Archive

Posts Tagged ‘optimization’

Optimizing MySQL Queries

June 18, 2009 Leave a comment

Hey buddies,
I searched for different MySQL optimization techniques. I consolidated all result for everybody’s reference. [:)]

After you delete a lot of rows for a particular table you should optimize it.

1. optimize table tableName;

If you have inserted a great number of rows I would analyze the table with SQL similar to the following.

1. analyze table tableName;

Try to avoid NULLs
Nulls are a special case in most databases. MySQL is no exception to this rule. They require more coding to handle internally, more checking, special index logic, and so on. Some developers simply aren’t aware, and when NULL is the default, that is the way tables are created. However it’s better to use NOT NULL in most cases, and even use a special value, such as 0 or -1 for your default value.

Optimizing COUNT (my_col) and COUNT (*)

If you’re using MyISAM tables, count(*) with no where clause is very fast because the statistics on rowcounts is exact. So MySQL doesn’t have to look at the table at all to get the count. The same can be said for count(my_col) if that column is NOT NULL.

If you are doing count() with a where clause, there’s not much you can do to optimize it further, beyond the obvious of indexing the column in the where clause.
MyISAM keeps an internal cache of table meta-data like the number of rows. This means that, generally, COUNT(*) incurs no additional cost for a well-structured query. InnoDB, however, has no such cache. For a concrete example, let’s say we’re trying to paginate a query. If you have a query SELECT * FROM users LIMIT 5,10, let’s say, running SELECT COUNT(*) FROM users LIMIT 5,10 is essentially free with MyISAM but takes the same amount of time as the first query with InnoDB. MySQL has a SQL_CALC_FOUND_ROWS option which tells InnoDB to calculate the number of rows as it runs the query, which can then be retreived by executing SELECT FOUND_ROWS().

Optimizing Subqueries

MySQL’s query optimization engine isn’t always the most efficient when it comes to subqueries. That’s why it is often a good idea to convert a subquery to a join. Joins have already been handled properly by the optimizer. Of course, be sure the column you’re joining on in the second table is indexed. On the first table MySQL usually does a full table scan on against the subset of rows from the second table. This is part of the nested loops algorithm, which MySQL often engages to perform join operations.

SELECT a.id,
(SELECT MAX(created)
FROM posts
WHERE author_id = a.id)
AS latest_post
FROM authors a

Since this subquery is correlated, i.e., references a table in the outer query, one should convert the subquery to a join.
SELECT a.id, MAX(p.created) AS latest_post
FROM authors a
INNER JOIN posts p
ON (a.id = p.author_id)
GROUP BY a.id

Optimizing UNION
UNION has an interesting optimization that exists across a few different databases. It’s obvious when you think about how it works. UNION gives you the rows from two tables that don’t exist in the other. So implicitly, you are removing duplicates. To do this the MySQL database must return distinct rows, and thus must sort the data. Sorting, as we know is expensive, especially for large tables.
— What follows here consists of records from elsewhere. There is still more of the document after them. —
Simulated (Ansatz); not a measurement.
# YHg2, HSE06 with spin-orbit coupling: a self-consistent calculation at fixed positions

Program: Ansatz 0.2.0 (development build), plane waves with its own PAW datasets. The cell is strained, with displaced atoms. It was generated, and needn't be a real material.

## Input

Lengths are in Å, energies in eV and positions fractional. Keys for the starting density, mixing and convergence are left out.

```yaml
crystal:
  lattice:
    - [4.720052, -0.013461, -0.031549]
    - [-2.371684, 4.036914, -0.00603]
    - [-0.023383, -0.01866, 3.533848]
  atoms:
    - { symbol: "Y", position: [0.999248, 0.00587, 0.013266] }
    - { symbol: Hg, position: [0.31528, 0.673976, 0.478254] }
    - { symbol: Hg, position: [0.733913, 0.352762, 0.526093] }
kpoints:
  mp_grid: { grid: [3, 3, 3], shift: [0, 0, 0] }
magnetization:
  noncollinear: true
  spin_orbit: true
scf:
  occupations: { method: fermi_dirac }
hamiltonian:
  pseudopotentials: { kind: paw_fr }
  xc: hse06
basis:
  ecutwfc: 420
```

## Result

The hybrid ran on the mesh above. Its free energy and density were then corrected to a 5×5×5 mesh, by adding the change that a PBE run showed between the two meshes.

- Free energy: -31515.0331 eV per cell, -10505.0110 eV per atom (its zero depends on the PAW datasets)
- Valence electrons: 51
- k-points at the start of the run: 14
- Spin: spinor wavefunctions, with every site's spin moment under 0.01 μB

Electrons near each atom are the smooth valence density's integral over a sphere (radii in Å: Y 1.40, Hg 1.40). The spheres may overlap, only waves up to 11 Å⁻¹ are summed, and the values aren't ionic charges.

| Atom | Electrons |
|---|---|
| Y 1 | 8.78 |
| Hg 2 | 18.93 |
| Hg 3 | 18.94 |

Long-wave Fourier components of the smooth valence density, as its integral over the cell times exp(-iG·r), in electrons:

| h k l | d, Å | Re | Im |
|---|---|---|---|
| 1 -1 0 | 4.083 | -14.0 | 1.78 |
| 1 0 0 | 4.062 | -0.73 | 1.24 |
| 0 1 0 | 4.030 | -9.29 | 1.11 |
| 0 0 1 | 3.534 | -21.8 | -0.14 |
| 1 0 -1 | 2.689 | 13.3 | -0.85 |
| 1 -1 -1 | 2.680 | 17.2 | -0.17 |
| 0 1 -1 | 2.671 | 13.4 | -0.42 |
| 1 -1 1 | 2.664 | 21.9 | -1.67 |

UNION ALL can very well be a big speedup for you. UNION ALL will provide the results you want, without the heavy overhead of sorting the data.

Learn Your Indices

Often your choice of indices will make or break your database. For those who haven’t progressed this far in their database studies, an index is a sort of hash. If we issue the query SELECT * FROM users WHERE last_name = ‘Goldstein’ and last_name has no index then your DBMS must scan every row of the table and compare it to the string ‘Goldstein.’ An index is usually a B-tree (though there are other options) which speeds up this comparison considerably.

You should probably create indices for any field on which you are selecting, grouping, ordering, or joining. Obviously each index requires space proportional to the number of rows in your table, so too many indices winds up taking more memory. You also incur a performance hit on write operations, since every write now requires that the corresponding index be updated.

Read Peter Zaitsev’s MySQL Performance Blog if you’re into the nitty-gritty of MySQL performance. He covers many of the finer aspects of database administration and performance.